The Golden Coach
The Golden Coach, adapted very freely from Prosper Mérimée’s Le Carosse du Saint Sacrément, takes place in the eighteenth century and revolves around the golden coach that the viceroy of Peru had delivered from Europe. His mistress hopes that he will give it to her as a love token, but he chooses instead to bestow it on Camilla, the star of a touring commedia dell’arte company from Italy. The viceroy’s ministers threaten to depose him if he goes through with his ruinously extravagant gesture. Camilla resolves the impasse by donating the coach to the bishop of Lima.
“My principal collaborator on this film,” Renoir recalls in his sketchily autobiographical My Life and My Films, “was the late Antonio Vivaldi. I wrote the script while listening to records of his music, and his wit and sense of drama led me on to developments in the best tradition of the Italian theater.”
Nonetheless, the film, as well as the coach itself, was conceived primarily as a vehicle for the tempestuous talents of Anna Magnani. Renoir considered her incarnation of Camilla “dazzling” and clearly built the film around her. Her flair for demotic street comedy was transfigured into stylized nobility by sumptuous costuming and Renoir’s formal camera work.
In its own time, however, The Golden Coach was an international failure in all three language versions with both the critics and the public. (Produced at Cinecittà in Rome, it was premiered in its French version in Paris in February 1953. Renoir repeatedly preferred the English version presented in this release to the Italian version.) The fifties were not a time for subtextual analysis of movies. Yet even Bosley Crowther, the powerful no-nonsense critic of the New York Times, was compelled to acknowledge the sensuous texture of the color photography as he dismissed the film’s apparently naïve plot and its supposedly “beauteous” and “ravishing” star. “But what we see in Miss Magnani,” the captious Crowther cackled, “is a bar refinement of a female guttersnipe, a lusty and lumpish termagant with more raucous vitality than charm.”

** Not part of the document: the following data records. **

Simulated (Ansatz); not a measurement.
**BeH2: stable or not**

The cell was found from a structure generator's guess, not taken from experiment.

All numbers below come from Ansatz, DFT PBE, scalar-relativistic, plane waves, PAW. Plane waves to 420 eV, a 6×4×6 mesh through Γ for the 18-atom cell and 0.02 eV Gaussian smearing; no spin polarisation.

Seen today by the international community of cinephiles as a truly “beauteous” and “ravishing” comic fantasy from Jean Renoir’s late period, The Golden Coach can best be appreciated as an illustrious filmmaker’s elegant tribute to the theater. The “comedy” does not consist of laugh-provoking gags or expertly timed slapstick, but is based instead on a clear-eyed vision of art’s denial of “normal” life. Instead of seeking the nonexistent “psychology” of the characters, one must follow the flowing images as a mobile painting driven by Magnani and Vivaldi across the canvas of an Italianate spectacle. Eric Rohmer has described The Golden Coach as “the open sesame” of all Renoir’s work. The two customary poles of his work—art and nature, acting and life—take shape in two facing mirrors, which reflect each other’s images back and forth until it is impossible to tell where one ends and the other begins.
To claim, as reviewers of the time did, that Renoir had failed to produce a convincing narrative, is to scorn Matisse and Picasso for not painting plausible pictures. Jean Renoir, the son of Auguste Renoir, became a modernist of the cinema in the manner of Cézanne’s assertion that he was painting pictures, not apples. Renoir films ideas out of pictures. He seduces the mind through the eyes. To the untutored eye the acting, aside from Magnani, ranges from inadequate to indifferent. The dialogue ranges from the functional to the feckless. Yet the film concludes on a note of sublime eloquence when Don Antonio, the stage manager, addresses the Columbine of Anna Magnani: “You were not made for what is called life. Your place is among us, the actors, acrobats, mimes, clowns, jugglers. You will find your happiness only on stage each night for the two hours in which you ply your craft as an actress—that is, when you forget yourself. Through the characters that you will incarnate, you will perhaps find the real Camilla.”
Then Don Antonio asks Camilla if she misses her three vanished lovers. After a moment’s meditation, the gloriously ambivalent Magnani replies, “A leetle.” The brilliant, unforced ironies of The Golden Coach remind us that conventional cleverness and facility are no substitutes for genius. One must not merely look at The Golden Coach. One must look through it to discern the cinematic brush strokes of a great artist.